The Materiality Gap between Investors, the C-suite and Board

Source: The Conference Board Governance Center, 26 January 2017

Investors, the C-suite and boards have different views about what is, or should be, considered material information. A company’s financial results would be considered material by all parties. Based on SEC rules, companies are required to provide updates on their financial results on a quarterly and annual basis (10-Q and 10-K, respectively) and also timely disclose specified material developments that occur in between quarters (8-K and/or press release). Beyond pure financial information, other examples of material news would include merger & acquisition activity, changes in control and/or management changes, significant product announcements, dividends, etc.

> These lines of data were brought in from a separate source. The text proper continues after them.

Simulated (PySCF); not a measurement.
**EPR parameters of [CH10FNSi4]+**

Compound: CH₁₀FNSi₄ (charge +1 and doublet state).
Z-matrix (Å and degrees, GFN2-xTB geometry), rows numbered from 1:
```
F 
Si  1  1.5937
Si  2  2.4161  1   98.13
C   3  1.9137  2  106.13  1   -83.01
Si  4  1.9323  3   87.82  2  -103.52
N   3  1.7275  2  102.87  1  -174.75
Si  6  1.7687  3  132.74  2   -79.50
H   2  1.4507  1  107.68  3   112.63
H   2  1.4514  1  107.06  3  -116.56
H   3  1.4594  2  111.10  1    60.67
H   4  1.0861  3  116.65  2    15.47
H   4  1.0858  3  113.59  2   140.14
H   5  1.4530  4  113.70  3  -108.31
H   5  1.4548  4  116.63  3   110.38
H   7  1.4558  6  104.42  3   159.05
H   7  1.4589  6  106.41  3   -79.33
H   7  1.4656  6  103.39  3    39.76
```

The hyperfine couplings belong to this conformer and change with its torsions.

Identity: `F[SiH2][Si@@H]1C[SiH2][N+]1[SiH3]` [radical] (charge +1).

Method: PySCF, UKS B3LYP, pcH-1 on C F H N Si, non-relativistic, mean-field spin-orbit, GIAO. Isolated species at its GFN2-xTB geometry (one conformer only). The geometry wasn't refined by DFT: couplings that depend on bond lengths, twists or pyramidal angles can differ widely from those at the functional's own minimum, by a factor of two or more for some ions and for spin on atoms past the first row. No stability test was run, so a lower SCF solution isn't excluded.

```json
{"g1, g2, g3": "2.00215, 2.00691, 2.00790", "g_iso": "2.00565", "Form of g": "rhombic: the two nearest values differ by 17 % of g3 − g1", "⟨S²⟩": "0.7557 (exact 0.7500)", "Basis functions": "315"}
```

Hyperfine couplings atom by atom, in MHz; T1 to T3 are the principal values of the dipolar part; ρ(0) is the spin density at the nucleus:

The definition of materiality varies from company to company and industry to industry because it is a fact-based determination that is subject to interpretation. The Supreme Court, SEC, Financial Accounting Standards Board (FASB), international regulators, etc. have all offered their opinions/guidance on the definition of materiality. The SEC, in its Selective Disclosure and Insider Trading Rule, defined material information as something where “there is a substantial likelihood that a reasonable shareholder would consider it important” in making an investment decision. To fulfill the materiality requirement, there must be a substantial likelihood that a fact “would have been viewed by the reasonable investor as having significantly altered the ‘total mix’ of information made available.”